“Oh my God, can’t believe I bumped into someone on the street and they dropped the book I WROTE. So embarrassing.”
“I just wanted the ground to swallow me up today. I was collecting my Nobel Peace Prize and my trousers fell down! FML!”
“I shat and pissed myself today! AWKWARD! Luckily I’m CEO of one of the largest petroleum companies in the entire world, so it’s not all bad!”
“I died today at work – not ideal! Thankfully I gave hundreds of thousands of pounds to charity during my life so will definitely be getting into Heaven. Phew!”
You know the humblebrag – it’s a sneaky, underhanded way of bragging hard, but disguising the boasting by framing it with something self-deprecating. It’s annoying and people that do it are also annoying. If you’re going to boast, just boast. Do it with a wink and nobody will care; do it without one and nobody will care either (probably).
However, frustrating research that comes from a study conducted at the University of Economics in Prague shows that it might actually sort of work. Providing you only really use it in job interviews, anyway. The study involved grabbing a load of college students and subjecting them to a number of typical job interview questions.
When asked everyone’s favourite question: “What’s your biggest weakness?” their answers were analysed. Out of 91 candidates, 26 humblebragged in their answers – which really, they should have; it’s a job interview, so you want to spin a negative question into a positive answer. You know: “I think I work too hard” or “I’m too good-looking and it distracts all the female employees” or “MONEY LITERALLY SPRAYS OUT OF MY EARS TWO HUNDRED TIMES A DAY”.

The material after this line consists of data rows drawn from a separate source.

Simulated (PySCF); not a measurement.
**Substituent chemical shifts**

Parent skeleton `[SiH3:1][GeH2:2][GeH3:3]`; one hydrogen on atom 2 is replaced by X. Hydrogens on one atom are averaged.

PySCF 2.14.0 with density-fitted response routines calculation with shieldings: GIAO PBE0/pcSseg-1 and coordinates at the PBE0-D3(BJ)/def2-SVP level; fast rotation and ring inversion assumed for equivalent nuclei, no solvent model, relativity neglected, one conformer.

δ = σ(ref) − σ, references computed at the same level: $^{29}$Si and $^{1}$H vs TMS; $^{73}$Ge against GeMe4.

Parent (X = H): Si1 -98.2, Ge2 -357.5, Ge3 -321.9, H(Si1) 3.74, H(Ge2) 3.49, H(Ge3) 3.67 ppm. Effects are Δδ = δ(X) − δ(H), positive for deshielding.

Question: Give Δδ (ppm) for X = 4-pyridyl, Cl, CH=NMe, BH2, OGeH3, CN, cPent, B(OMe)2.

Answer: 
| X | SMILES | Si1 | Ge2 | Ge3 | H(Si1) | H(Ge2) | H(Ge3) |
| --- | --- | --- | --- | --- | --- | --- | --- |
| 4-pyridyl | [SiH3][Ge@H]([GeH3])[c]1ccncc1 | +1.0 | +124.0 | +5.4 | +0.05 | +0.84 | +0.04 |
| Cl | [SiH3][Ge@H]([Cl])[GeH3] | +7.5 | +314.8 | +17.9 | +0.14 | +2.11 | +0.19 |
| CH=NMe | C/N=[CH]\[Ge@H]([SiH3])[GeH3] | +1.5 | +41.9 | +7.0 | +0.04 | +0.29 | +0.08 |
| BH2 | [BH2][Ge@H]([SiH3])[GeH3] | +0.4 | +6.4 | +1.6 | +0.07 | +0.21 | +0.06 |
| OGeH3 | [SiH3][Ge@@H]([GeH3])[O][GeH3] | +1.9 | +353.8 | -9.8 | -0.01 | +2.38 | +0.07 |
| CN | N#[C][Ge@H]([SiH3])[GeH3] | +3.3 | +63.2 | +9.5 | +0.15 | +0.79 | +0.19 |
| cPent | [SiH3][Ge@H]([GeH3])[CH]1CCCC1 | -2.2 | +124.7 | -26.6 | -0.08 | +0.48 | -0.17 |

The second part of the study involved showing those answers to more volunteers, and asking whether the applicants would be a good fit for “the job”. Here’s what the researchers said:
“We... observed a negative effect of humblebragging on perceived sincerity, likeability, and trustworthiness. However, there were positive effects of humblebragging on competence, dependability, and flexibility.”
So, it sort of pays off? Well, as with many a great, time-consuming study, the end result actually appears to have been a tad moot. The researchers wrote:
“Possibly because of the mutual elimination of these opposing forces, humblebragging led to neither more, nor less positive overall evaluation of a candidate’s suitability for the job.”
Basically, you can do it if you want – your potential employer will trust in your core strengths and competence, but they’ll probably think you’re a bit of a dick. Thing is, you can afford to be a bit of a dick if you’re good at your job, really, can’t you? Being a dick and also being terrible at your job – now that’s where the problems begin.
Anyway, I’ve got to head off now – have to go and pay back my local gym hundreds of pounds for breaking all their machines because I’m too strong. SO ANNOYING!!!!!!